Just a few more hours now until Belgium-USA and it's hard not to feel it. The buzz, the hype, anticipation, the nervousness. It's in the smiles of that guy on the subway in the Clint Dempsey jersey. It's on the face of that girl in star-spangled spandex making her way toward Soldier Field in Chicago. It's in your own fidgeting foot underneath your desk, itching to start walking out of the office, out onto the street, down to the bar or to the park or to wherever you are going to watch the game and maybe -- just maybe -- explode in joy and relief when the final whistle comes.
There's so much to do before we get there. So many miles to go before we sleep.
There are preview videos to watch. Expert predictions to read. Endless streams of tweets to pore over in hopes of gleaning tasty morsels of information about Jozy Altidore's hamstring, Michael Bradley's mindset, Kyle Beckerman's growing stature as a player and a sex symbol (?), and who's going to get the starting nod, Geoff Cameron or Omar Gonzalez?
There are decisions to make, too. Like, is it OK to eat Belgian waffles today? What 'Merican beer should you drink if Klinsi's boys win?
But in the end, we all know these are silly, irrelevant questions. Because today isn't about waffles or moules frites or Belgium. It's not about the United States, either. And ultimately, it's not about soccer.
It's about a cultural moment and a burgeoning community of soccer fans who have loved the game for years and have worked to see it grow. It's about the stranger standing next to you at that viewing party in Kansas City or Redondo Beach or Orlando who might not fully grasp the offside rule but fully understands the joy of having fun and expressing a passion. It's about a TV news anchor asking she should say "nil" or whether she can still say "zero." (Either is just fine, by the way.)

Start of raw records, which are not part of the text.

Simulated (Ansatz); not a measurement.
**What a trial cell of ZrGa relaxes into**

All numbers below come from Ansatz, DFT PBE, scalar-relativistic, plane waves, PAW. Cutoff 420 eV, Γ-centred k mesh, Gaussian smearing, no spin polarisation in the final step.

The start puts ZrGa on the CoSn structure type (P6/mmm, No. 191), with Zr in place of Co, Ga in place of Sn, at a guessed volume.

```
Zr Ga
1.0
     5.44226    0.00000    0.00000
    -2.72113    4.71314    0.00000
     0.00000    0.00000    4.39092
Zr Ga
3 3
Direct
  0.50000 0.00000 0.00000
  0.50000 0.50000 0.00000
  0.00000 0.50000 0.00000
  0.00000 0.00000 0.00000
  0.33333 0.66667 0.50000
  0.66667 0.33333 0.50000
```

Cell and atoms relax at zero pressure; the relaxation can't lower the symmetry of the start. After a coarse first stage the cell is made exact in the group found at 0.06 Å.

They are the new fans, drawn to the energy and buzz of a sport on the rise in the constantly shifting cultural landscape that is America and Canada. Not that soccer is a new phenomenon here. It's been around for decades. But we'd be naive if we didn't say there is something happening here. There is a movement that started a few years ago that ushered in a new era of supporters and soccer culture.
And whether the US wins or loses isn't going to change that. It won't determine whether soccer has "made it" in America. It won't have some kind of impact on MLS's continued evolution.
What this Belgium game will do, though, is send another message to the world that American soccer is something real. Something that we take seriously. And the game will open a few more eyes here in the States to the fact that, yes, we do care about the world's game and that, yes, we do have soccer culture, one that has existed for years. All anyone had to do was look around.
And so, let me end by saying this: I do believe. In fact, win or lose, I believe.
Though I'd be lying if I didn't admit that I'd believe a little more if the US won.